[B][SIZE=5]Private property price tracker under review[/SIZE][/B]

Published on Dec 4, 2014 12:58 AM

By Rennie Whang

A WIDELY watched index used to track prices in the private property sector may be revamped to give a more up-to-date picture of the market.

There has been concern that the property price index (PPI), as it is called, does not give an accurate snapshot because it does not take into account the different type of units available, their size and quality. There are also too few transactions included.

The index, last modified in 2000 by the Urban Redevelopment Authority (URA), is also issued quarterly, which some say hinders its ability to be timely in a fast-changing market.

URA said yesterday that it is reviewing the need to revise it, in line with the revision of the Housing Board's resale price index (RPI). It added that reviews are done "periodically... to understand other ways of computing property price indices and ascertain the robustness of the PPI".

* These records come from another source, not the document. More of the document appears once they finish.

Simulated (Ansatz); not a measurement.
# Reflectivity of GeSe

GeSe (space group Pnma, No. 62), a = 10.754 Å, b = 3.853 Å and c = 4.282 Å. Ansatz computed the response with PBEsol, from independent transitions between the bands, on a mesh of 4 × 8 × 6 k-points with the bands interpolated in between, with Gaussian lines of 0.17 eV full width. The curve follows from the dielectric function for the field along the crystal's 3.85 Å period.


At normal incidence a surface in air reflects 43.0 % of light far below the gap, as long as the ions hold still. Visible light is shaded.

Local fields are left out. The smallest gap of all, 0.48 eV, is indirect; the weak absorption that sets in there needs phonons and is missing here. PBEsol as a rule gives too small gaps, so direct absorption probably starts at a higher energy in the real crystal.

The review will take time as the index is more complex, a spokesman said. "Unlike the RPI, the PPI is computed for both completed and uncompleted units. Additionally, there is greater diversity in private housing."

The Singapore Real Estate Exchange and National University of Singapore (NUS) both produce indexes tracking prices. These are issued monthly.

The PPI is based on transaction prices from caveats lodged and uses a "moving average" method. This means the weights used to compute it are derived by taking the moving average of the values of properties transacted in each market segment over 12 quarters.

But Associate Professor Sing Tien Foo of NUS' department of real estate said it fails to account for changes in the quality of property in different locations.